Researchers Find More Evidence for the Higgs Boson

Analysis of years of data from the Large Hadron Collider shows evidence the particle decays into bottom quarks

Higgs Boson
ATLAS Collaboration/CERN

July 4, 2012. Besides being the United States’ 236th birthday, it was the day that physicists announced that they had found strong evidence of the Higgs boson, an elusive particle that imparts mass to other elementary particles in the universe. It was one of the most important achievements in physics in the last century, and it took the construction of the Large Hadron Collider, the giant particle accelerator based outside Geneva, Switzerland, to test for it. Following that triumph, the physics community was confident that more discoveries would follow from CERN. But literally quadrillions of proton collisions in the collider later, nothing new has emerged. Now, however, after sifting through years of data, researchers working on the LHC’s ATLAS experiment announced that they can confirm something new: the decay of the Higgs boson produces bottom quarks, lending support to a theoretical framework of physics known as the Standard Model of particle physics.

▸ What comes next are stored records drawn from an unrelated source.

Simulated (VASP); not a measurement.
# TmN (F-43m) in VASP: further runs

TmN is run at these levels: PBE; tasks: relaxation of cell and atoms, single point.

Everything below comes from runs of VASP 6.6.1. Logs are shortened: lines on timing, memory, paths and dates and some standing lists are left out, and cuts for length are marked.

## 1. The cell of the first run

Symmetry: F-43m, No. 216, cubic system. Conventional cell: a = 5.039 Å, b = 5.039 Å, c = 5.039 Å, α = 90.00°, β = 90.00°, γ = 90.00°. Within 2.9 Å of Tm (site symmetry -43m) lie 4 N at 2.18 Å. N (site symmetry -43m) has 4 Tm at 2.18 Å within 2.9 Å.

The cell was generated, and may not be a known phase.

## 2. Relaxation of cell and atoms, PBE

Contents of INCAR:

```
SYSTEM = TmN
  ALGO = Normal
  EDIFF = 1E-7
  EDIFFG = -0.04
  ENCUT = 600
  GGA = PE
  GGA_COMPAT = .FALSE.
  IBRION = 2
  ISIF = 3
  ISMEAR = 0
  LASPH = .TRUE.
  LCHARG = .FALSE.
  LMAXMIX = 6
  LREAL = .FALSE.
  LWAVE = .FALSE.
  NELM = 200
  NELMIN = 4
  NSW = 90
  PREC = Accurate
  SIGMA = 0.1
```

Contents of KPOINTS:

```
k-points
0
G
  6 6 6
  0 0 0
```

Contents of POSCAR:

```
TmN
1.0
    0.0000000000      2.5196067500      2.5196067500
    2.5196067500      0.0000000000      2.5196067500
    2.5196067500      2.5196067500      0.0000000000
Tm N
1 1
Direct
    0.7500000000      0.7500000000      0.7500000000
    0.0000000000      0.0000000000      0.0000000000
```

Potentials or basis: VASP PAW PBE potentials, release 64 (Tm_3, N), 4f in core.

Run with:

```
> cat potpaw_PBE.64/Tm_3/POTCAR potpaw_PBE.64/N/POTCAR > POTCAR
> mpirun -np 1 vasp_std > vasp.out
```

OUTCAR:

According to a press release, the 2012 Higgs sighting was incomplete. While actually observing a Higgs boson is not currently possible, detecting the bits the particle decays into is something the particle accelerator can do. At that time, two predicted particles called W and Z bosons were observed, which are expected in about 30 percent of decaying Higgs bosons. But researchers did not see the particles expected 60 percent of the time—bottom quarks.

Or at least, so they thought. The problem, explains the Wire, is that they did see bottom quarks, just too many of them; the collider produces lots of bottoms quarks through various interactions besides the streams of protons it's been designed to slam into one another. So figuring out whether a bottom quark detected in the LHC came from a decaying Higgs boson or from somewhere else proved extremely difficult. That’s why it took so long for scientists to reach the point of reasonable certainty that some of the bottom quarks they were observing were coming from Higgs decay. Looking at all the data since 2011 and using new analytical techniques like deep artificial neural nets and machine learning, they finally found statistically significant evidence of the Higgs-generated bottom quarks.

“It’s the first time we’ve seen the Higgs coupling to bottom quarks, which had been predicted,” John Huth, a Harvard University particle physicist who works on the ATLAS experiment, tells Ryan F. Mandelbaum at Gizmodo. “We thought it would happen, but until we saw it, we wouldn’t know for sure that it coupled to quarks in this way.”

While the finding is a triumph of analysis and another confirmation that we’ve likely found the Higgs boson, it’s also mildly disappointing. That’s because it fits nicely in the Standard Model, which physicists have been working with since the early 1970s. While the model explains a lot about particle physics, it has some gaping holes. For instance, it doesn’t address gravity or explain dark matter. Since the LHC was switched on, researchers had hoped for evidence of “weird” particles that would break or expand the Standard Model or confirm supersymmetry, an addendum to the model that helps explain mass. That has simply not happened, at least not yet.

For now, physicists may have to wait a few more years before the laws of nature are rewritten. The LHC is undergoing a series of power upgrades that will be complete in 2026 and when it's switched back on the juiced-up particle accelerator may lead to the type of weird science the field needs to move beyond even John Hughes' wildest imagination.